Blog by Michèle Nuijten for Tilburg University on the occasion of World Digital Preservation Day.
We have all seen headlines about scientific findings that sounded too good to be true. Think about the headline “a glass of red wine is the equivalent of an hour in the gym”. A headline like this may make you skeptical right away, and rightly so. In this particular case, it turned out that several journalists got carried away, and the researchers never made such claims.
However, sometimes the exaggeration of an effect already takes place in the scientific article itself. Indeed, increasing evidence shows that many published results might be overestimated, or even false.
This excess of overestimated results is probably caused by a complex interaction of different factors, but there are several leads of what important problems might be.
The first problem is publication bias: studies that “find something” have a larger probability to be published than studies that don’t find anything. You can imagine that if we only present the success stories, the overall picture gets distorted and overly optimistic.
This publication bias may lead to the second problem: flexible data analysis. Scientists can start showing strategic behavior to increase their chances to publish their findings: “if I leave out this participant, or if I try a different analysis, maybe my data will show me the result I was looking for.” This can even happen completely unconsciously: in hindsight, all these decisions may seem completely justified.
The third problem that can distort scientific results are statistical errors. Unfortunately, it seems that statistical errors in publications are widespread (see, e.g., the prevalence of errors in psychology).
The fact that we make mistakes and have human biases, doesn’t make us bad scientists. However, it does mean that we have to come up with ways to avoid or detect these mistakes, and that we need to protect ourselves from our own biases.
I believe that the best way of doing that is through open science.
One of the most straightforward examples of open science is sharing data. If raw data are available, you can see exactly what the conclusions in an article are based on. This way, any errors or questionable analytical choices can be corrected or discussed. Maybe the data can even be used to answer new research questions.
Sharing data can seem as simple as posting them on your own personal website, but this has proven to be rather unstable: URLs die, people move institutions, or they might leave academia altogether. A much better way to share data is via certified data repositories. That way, your data are safely stored for the long run.
Open data is only one example of open science. Another option is to openly preregister research plans before you actually start doing the research. You can also make materials and analysis code open, publish open access, or write public peer reviews.

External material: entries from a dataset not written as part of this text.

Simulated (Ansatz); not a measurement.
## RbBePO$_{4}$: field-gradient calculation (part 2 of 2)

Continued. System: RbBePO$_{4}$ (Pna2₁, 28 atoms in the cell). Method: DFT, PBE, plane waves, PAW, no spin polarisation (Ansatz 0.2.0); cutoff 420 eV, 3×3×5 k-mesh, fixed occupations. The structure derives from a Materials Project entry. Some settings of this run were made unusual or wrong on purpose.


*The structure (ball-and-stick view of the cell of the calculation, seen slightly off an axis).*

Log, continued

Of course, it is not always possible to make everything open in every research project. Practical issues such as privacy can restrict how open you can be. However, you might be surprised by how many other things you can make open, even if you can’t share your data.
I would like to encourage you to think about ways to make your own research more open. Maybe you can preregister your plans, maybe you can publish open access, maybe you can share your data. No matter how small the change is, opening things up will make our science better, one step at a time.